If the business world feels different, it should.
If the conversations in board rooms and conference rooms are uncomfortable and honest, if they involve the stories and the perspectives of all employees, they should.
That, Carla Walker-Miller said, is the sign that change is happening.
"The last five months of our lives have really been disorienting," she said during a keynote presentation that was part of the Center for Automotive Research's Management Briefing Seminars in August. "As an American, as a Black woman, as a mother, as a human, as a Detroiter — I, like so many Americans, I am feeling emotionally raw, disquieted and unsettled right now."
That's because America shifted this summer. The death of George Floyd was a flashpoint for the country and for many of its citizens, millions of whom took to the streets to protest. They shouted and chanted together, marched, carried homemade signs and held their fists in the air — all to deliver a single, unified message: Black lives matter.

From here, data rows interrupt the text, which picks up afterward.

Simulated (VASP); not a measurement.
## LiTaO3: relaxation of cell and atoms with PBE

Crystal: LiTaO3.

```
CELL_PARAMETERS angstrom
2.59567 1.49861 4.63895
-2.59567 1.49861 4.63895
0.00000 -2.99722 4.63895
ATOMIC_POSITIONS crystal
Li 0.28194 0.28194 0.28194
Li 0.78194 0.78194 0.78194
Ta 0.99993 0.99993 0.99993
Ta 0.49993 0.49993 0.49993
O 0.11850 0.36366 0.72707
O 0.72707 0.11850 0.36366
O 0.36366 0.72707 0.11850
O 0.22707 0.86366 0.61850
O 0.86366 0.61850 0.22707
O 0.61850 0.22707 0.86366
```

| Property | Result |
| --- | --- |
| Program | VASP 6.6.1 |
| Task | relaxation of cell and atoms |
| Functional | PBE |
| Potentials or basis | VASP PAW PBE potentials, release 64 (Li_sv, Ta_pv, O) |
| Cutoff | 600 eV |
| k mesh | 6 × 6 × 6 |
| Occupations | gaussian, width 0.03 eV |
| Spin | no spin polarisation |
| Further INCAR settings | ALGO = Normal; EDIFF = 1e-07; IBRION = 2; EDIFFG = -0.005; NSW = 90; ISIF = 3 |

This time, corporate America heard.
Dozens of companies and organizations released statements acknowledging that their businesses and society had fallen short when it comes to race. Many vowed to do better and start conversations to find out how.
"This, right now, is what disruption feels like to those who are being disrupted. Because today — in every home, in every business, in every playground — we are experiencing transformational change. Our collective reality has changed in the space of a few short months and we have never seen anything like it," Walker-Miller said.
"We are being called upon — we are being challenged — to look at our own organizations, our own boards, our own C Suites [and] departments, our own actions and our choices and say, 'Yes this is normal, this is how it has been, but is this right? Is this fair? Is this equitable? Is this just?' And the biggest change — the tectonic shift — is the recognition … that this racial justice conversation is a business conversation."
Walker-Miller is the founder and CEO of Walker-Miller Energy Services LLC, a Detroit-based company that performs home energy assessments to identify energy saving opportunities. The business, founded in 2000, represents a landmark on an unexpected professional journey.
"I am not an entrepreneur by choice," Walker-Miller said. "My goal was always to have a corporate career. And as I entered my corporate career as a degreed engineer in the body of a Black woman decades ago, I didn't have the context to realize that there were additional unwritten responsibilities that were required in order for me to be successful. And those responsibilities should have been written because they still exit today.
"Because no matter how hard I worked, I didn't have the context to understand that part of my success depended upon the strategic imperative that I behave as if I was OK. That I behave as if I was treated fairly every day, and that I learn to push through as if daily injustices of being an engineer in a technical environment did not exist.
"From unconscious and unintended bias to plain old sexism and racism, part of my job was to pretend that those things were not real," she said. "So upon hire, unknowingly, I became subject to an unspoken deal with corporate America. That deal was that I would pretend that I have the same opportunity — the same compensation, the same opportunity for retention, reward and advancement — as every white, male engineer."
That, she added, was not the case. She remembers the day that a well-meaning HR representative slid under her office door a copy of the compensation tables that showed she made significantly less than her equally qualified white, male colleagues.
She went to her supervisors and a correction was made to her salary, but it stung knowing that she had to fight for the compensation that she deserved and, for so long, had been entitled to.
Today, at the helm of her own company, she draws on those experiences. She works to be sure that her employees are treated fairly, compensated fairly and are given every opportunity possible to thrive.
There are always ways to improve on these goals, she said. That is why in 2018 Walker-Miller Energy made some strategic and bold business decisions. Among them, the company:
• Instituted a $15 an hour minimum wage.
• Began recruiting only team members who embrace the company's culture of kindness.
• Incorporated second-chance policies that give those with criminal records fair opportunities for employment.
Offering opportunities to those who have been incarcerated and convicted of felony crimes forced Walker-Miller out of her comfort zone. But that was exactly the place she needed to be. It was where her company needed to go if it was going to make a difference in the community, stand up for the principles she believed were worth fighting for and serving as a leader for others.
"The complications of the criminal justice system and the over-policing of Black and brown people is just so clear," Walker-Miller said of the decision. "Our philosophy is, if I interview you, and on that first interview I am not interested in you based on the interview, whether you have been incarcerated or not is none of my business. Because I am not interested in you. So why do you have to disclose first off? Why do you have to feed into a bias I may already have by saying, 'Oh, by the way, I have been incarcerated.'
"[At Walker-Miller Energy] you have an opportunity to tell your story: 'Yes, I have a conviction, this is what happened.' And then I have an opportunity to choose you. And that is all that we are asking, that people who have served their sentences have opportunity."